In order to improve the build time of a recent project, we took steps to identify and split out our build based on an emergent testing strategy. I will try to outline that strategy based on things we tried and thoughts we had. In an attempt not to descend into a discussion over tools and library preferences, I will only mention our intentions and not tools. Where I supply code examples, these will be in pseudo code in the Given/When/Then style.
We commonly use the ‘outside-in’ testing pattern, and that is how I will describe the steps we have taken when thinking about this strategy.
End to end testing
I believe there are two broad types of end to end testing which fit nicely into white box and black box testing methods. In both cases we drive the application from the outside interfaces, often a web UI.
On this recent project we had an overwhelming number of tests that drove a web UI. Anyone who has done web UI testing will know the time if often takes to run these tests. We frequently repeated a series of steps to get the application into a known state before getting to the actual test. This led to an ever increasing build time. In order to get the build time under control, we started to programmatically get the application in the right state before visiting the part of the application under inspection. This was not to replace the previous tests, but complement them.
These thoughts were recently solidified by Badri Janakiraman in his talk on Creating maintainable automated acceptance tests. When talking about curation of tests, Badri mentions identifying the core user journeys in an application. He goes onto encourage extracting those journeys from the acceptance test suite. The remaining tests are of a more functional feature, as in they are testing functions of a system, rather than the system holistically.
For example, a journey test may look like the following
Given an anonymous user
When I select items for my shopping cart and checkout
Then I receive an email with confirmation of my purchase
A functional test may look more like the following
Given a user at the checkout
When that user applies a discount code
Then a discount is applied to the final cost
These may not look all that different, but the journey is testing an end to end core path of the system. The code underneath should only drive the web UI in trying to accomplish this task. However the functional test gets the system into the state required and then drives the web UI to complete the test and run assertions.
With end to end testing, we inspected our application from it’s very edges. We controlled a web browser so that the tests behaved as if it were a user of the application. With integration testing, we want to inspect a slice of our application but we will do so by calling application code directly rather than drive a UI.
Our tests will look very similar to our functional end to end test.
Given a shopping cart
When a discount code is added
Then that code cannot be redeemed in another shopping cart
We are testing functions of the application and we want to ensure all parts of the application are integrated correctly. We will test at certain layers but the execution paths will visit many areas of the code base, dependent libraries and persistent mechanisms.

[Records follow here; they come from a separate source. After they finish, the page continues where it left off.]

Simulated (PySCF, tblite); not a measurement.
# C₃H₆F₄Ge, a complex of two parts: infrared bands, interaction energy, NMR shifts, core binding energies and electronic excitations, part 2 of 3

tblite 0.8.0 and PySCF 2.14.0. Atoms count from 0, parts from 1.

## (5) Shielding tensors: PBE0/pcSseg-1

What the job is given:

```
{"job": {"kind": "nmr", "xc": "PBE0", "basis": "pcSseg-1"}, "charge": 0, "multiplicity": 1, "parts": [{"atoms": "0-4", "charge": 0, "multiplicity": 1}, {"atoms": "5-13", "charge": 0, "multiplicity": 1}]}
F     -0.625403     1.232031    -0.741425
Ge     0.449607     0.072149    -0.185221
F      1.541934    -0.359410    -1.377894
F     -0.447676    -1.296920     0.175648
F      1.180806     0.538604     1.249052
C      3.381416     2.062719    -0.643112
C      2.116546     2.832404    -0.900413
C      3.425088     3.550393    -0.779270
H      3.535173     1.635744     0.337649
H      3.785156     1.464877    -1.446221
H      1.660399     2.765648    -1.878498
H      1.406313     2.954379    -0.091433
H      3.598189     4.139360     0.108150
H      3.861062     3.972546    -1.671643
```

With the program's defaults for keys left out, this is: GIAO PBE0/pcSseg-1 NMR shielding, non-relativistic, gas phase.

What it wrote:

Testing can occur at various layers and it really depends on where you want the test coverage. Testing database integration is a good example of this sort of test. The application has started, perhaps there are classes which talk to a database directly through a driver using a query language or maybe the code goes through a library that abstracts the intricacies of the underlying persistence system. It can sometimes seem as if the library is being tested rather than the logic of the application but by focusing on complex queries, validations and scopes can reduce the likelihood of that happening.
What to do with third party services?
These examples may include interacting with a third party service, perhaps some payment service. For this, the test may choose to stub out the interaction with the external service, or run a fully integrated test. Integration with the service should absolutely be tested, but I leave it to the reader to decide where that test runs.
I like to have the possibility of running offline so I would consider integration with 3rd party services as being a separate part of any testing strategy. As with testing 3rd party libraries, you don’t want or probably need to test these as much, especially if there are limits or costs involved. However with the prevalence of software as a service offerings out there it is wise to have tests that run something in the order of once a day to make sure no breaking changes have occurred in the service and that the application continues to integrate as expected. These tests may not be part of the main build pipeline but you’d also want these to run if your application went into maintenance mode to ensure the service remains compatible.
Dealing with non-deterministic tests
Non-deterministic tests are the bane of any project. When the build time increases a flakey test can really suck the reliability out of any build. One way to deal with these tests is to ‘quarantine’ them. This typically means having a new build in your CI server which is triggered by the core build. This means if it fails you only have to run this one build instead of all of the rest of the tests you know are ok. In many CI servers, triggers can be configured to fire on many things, including a failed build. If the flakey build keeps retrying when it fails then it will pass soon enough. If this build is included in any pipeline to staging and production you can make sure all the tests are good, even if it just once.
This is a way of dealing with flakey tests, but I’m not endorsing keeping them there. Efforts should be made to fix those and get them back into the core build.
One of the anti-patterns that comes up is hitting the database in unit tests. I’ve heard arguments in favour of this, but what you’re really trying to test is the business logic of your application, not the persistence library you’re using. I’m not saying don’t have tests that hit the database at all, but they should be reserved for elsewhere in your testing strategy, notably in the integration and end to end stages.
If you really must have a database in your unit tests, consider using an in-memory database so you avoid all the disk reading and writing. I know some will say you should be using the same setup as much as possible as your production environment, but those environments will be tested in a later phase of the strategy.
Another possibility is wrapping your tests in a transaction that can be rolled back. Many tests I’ve seen rebuild datasets for each test or group of tests and this can mean a lot of time spent doing setup rather than test execution. If you rollback on each test, nothing will be committed to the database, ensuring the data is consistent without rebuilding each time.
Tests are a way to increase confidence in an application but that confidence can be shattered if you do not trust your tests, or they take so long to run that you bypass them in various ways. Fundamentally, tests and build scripts should be considered in the same way that production code is. This small change of thought process can lead to better, more reliable and quicker tests.